Site icon DataFlair

Hive Join | HiveQL Select Joins Query | Types of Join in Hive

Hive Join - HiveQL Select Joins Query

Hive Join - HiveQL Select Joins Query

In Apache Hive, for combining specific fields from two tables by using values common to each one we use Hive Join – HiveQL Select Joins Query. However, we need to know the syntax of Hive Join for implementation purpose.

So, in this article, “Hive Join – HiveQL Select Joins Query and its types” we will cover syntax of joins in hive. Also, we will learn an example of Hive Join to understand well.

Moreover, there are several types of Hive join – HiveQL Select Joins: Hive inner join, hive left outer join, hive right outer join, and hive full outer join. We will also learn Hive Join tables in depth.

Apache Hive Join – HiveQL Select Joins Query

Basically, for combining specific fields from two tables by using values common to each one we use Hive JOIN clause.

In other words, to combine records from two or more tables in the database we use JOIN clause. However, it is more or less similar to SQL JOIN. Also, we use it to combine rows from multiple tables.

Moreover, there are some points we need  to observe about Hive Join:

a. Apache Hive Join Syntax

Following is a syntax of Hive Join – HiveQL Select Clause.
join_table:
  table_reference JOIN table_factor [join_condition]
  | table_reference {LEFT|RIGHT|FULL} [OUTER] JOIN table_reference
  join_condition
  | table_reference LEFT SEMI JOIN table_reference join_condition
  | table_reference CROSS JOIN table_reference [join_condition]

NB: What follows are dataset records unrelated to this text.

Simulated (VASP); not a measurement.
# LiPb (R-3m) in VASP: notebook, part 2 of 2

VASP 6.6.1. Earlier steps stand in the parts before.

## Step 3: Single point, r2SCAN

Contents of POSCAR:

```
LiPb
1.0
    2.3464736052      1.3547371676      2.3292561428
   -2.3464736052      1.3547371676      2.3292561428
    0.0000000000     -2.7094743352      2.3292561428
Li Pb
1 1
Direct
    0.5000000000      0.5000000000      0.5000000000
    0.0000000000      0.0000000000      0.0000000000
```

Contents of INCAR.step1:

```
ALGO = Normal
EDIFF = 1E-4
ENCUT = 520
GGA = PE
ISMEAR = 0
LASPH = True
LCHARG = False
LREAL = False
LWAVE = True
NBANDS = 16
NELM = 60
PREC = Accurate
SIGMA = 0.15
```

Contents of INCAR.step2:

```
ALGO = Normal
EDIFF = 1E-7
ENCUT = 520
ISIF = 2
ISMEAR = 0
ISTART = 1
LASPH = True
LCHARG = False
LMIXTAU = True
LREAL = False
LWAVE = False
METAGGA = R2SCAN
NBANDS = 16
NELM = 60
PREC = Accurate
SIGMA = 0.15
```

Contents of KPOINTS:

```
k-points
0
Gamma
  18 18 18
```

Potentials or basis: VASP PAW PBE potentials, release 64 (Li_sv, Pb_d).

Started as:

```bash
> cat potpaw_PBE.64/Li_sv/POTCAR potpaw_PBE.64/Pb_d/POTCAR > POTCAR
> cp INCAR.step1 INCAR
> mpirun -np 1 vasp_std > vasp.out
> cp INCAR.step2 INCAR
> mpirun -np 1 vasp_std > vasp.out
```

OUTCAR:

b. Example of Join in Hive

Example of Hive Join – HiveQL Select Clause.
However, to understand well let’s suppose the following table named CUSTOMERS.
Table.1 Hive Join Example

ID Name Age Address Salary
1 Ross 32 Ahmedabad 2000
2 Rachel 25 Delhi 1500
3 Chandler 23 Kota 2000
4 Monika 25 Mumbai 6500
5 Mike 27 Bhopal 8500
6 Phoebe 22 MP 4500
7 Joey 24 Indore 10000

Also, suppose another table ORDERS as follows:
Table.2 – Hive Join Example

OID Date Customer_ID Amount
102 2016-10-08 00:00:00 3 3000
100 2016-10-08 00:00:00 3 1500
101 2016-11-20 00:00:00 2 1560
103 2015-05-20 00:00:00 4 2060

Type of Joins in Hive

Basically, there are 4 types of Hive Join. Such as:

Types of Hive Join | HiveQL Select Clause

  1. Inner join in Hive
  2. Left Outer Join in Hive 
  3. Right Outer Join in Hive
  4. Full Outer Join in Hive 

So, let’s discuss each Hive join in detail.

a. Inner Join

Basically, to combine and retrieve the records from multiple tables we use Hive Join clause. Moreover, in SQL JOIN is as same as OUTER JOIN. Moreover, by using the primary keys and foreign keys of the tables JOIN condition is to be raised.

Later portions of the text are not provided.